Lending Club Investment Strategy
Lending Club is America’s #1 peer-to-peer (P2P) lender. The idea is simple: Lending Club allows you to be the bank, lending money to borrowers that you choose based on their credit worthiness. You can also lower your risk by borrowing to several lenders at once; spreading your money across a number of loans, just like a bank.

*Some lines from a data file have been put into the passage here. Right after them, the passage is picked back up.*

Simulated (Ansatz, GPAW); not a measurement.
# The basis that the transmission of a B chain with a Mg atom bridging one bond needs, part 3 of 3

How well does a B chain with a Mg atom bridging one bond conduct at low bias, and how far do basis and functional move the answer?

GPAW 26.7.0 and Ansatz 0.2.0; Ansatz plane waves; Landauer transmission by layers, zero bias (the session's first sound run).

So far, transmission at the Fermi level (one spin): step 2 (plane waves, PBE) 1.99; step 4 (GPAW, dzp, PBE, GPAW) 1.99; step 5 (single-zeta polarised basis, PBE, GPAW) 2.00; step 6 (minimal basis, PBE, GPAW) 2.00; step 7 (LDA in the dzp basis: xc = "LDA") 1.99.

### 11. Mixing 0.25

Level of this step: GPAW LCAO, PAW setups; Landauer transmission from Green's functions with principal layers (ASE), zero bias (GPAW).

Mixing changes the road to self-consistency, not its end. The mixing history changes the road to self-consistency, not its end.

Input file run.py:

Capitalist Review has had a substantial amount of capital tied into Lending Club loans since 2010. Lending Club is a publically traded company and was named one of America’s most promising companies by Forbes, making it a reliable business partner. We also believe Lending Club will provide a higher rate of return over any other traditional fixed-income investment (assuming the strategy listed below is followed to a tee). Lending Club also provides excellent returns for investors without the constant up and down that comes with investing in stocks. When the stock market is down 10% for the year, a Lending Club Investor portfolio can remain steady, making it ideal for those who do not like to ride the emotional waves of the stock market. Instead of seeing your portfolio lose thousands of dollars in value due to a bad day on the markets, Lending Club simply provides steady returns month after month after month. At Capitalist Review, we use a Lending Club Investor Portfolio that should provide better returns than 99% of other Lending Club lenders, providing around 8%-10% annually. This is our method:
- Income Verified?: ALWAYS select YES here
- Inquires in the last 6 months: 0
- Home Ownership: Own or Mortgage
- Delinquencies (in the last 2 years): 0
- Monthly Income: $6500 or more (updated 11/3/17)
- Do not invest in the state of Nevada
- Invest in B,C,D,E,F,G graded loans (updated 11/3/17)
- Reinvest loan payments
A few items to note in regards to the Lending Club Investor Portfolio presented here…
- Investing in loans that are income VERIFIED is one of the most under-looked strategies at Lending Club
- Avoid Arizona, California, Florida, and Nevada as they are notorious for high default rates (3 of these 4 are the top 3 in Bankrate’s article “Top 10 states for auto loan delinquencies“)
- Try to invest in only E, F, and G loans but consider B, C & D if you’re having trouble getting enough E-G loans
- Spread loans out over amounts of $25, $50, or $100 depending on how much you have to invest (investors with $100,000 or more to lend out can afford to make larger loans of $100), but most Lending Club investors should stick with $25 loans
Lending Club’s historical return predicts a return ranging from 6.69% to 10.77% for loans graded between B and G, but we should be on the higher end of that range using the Lending Club Investor Portfolio strategy outlined here.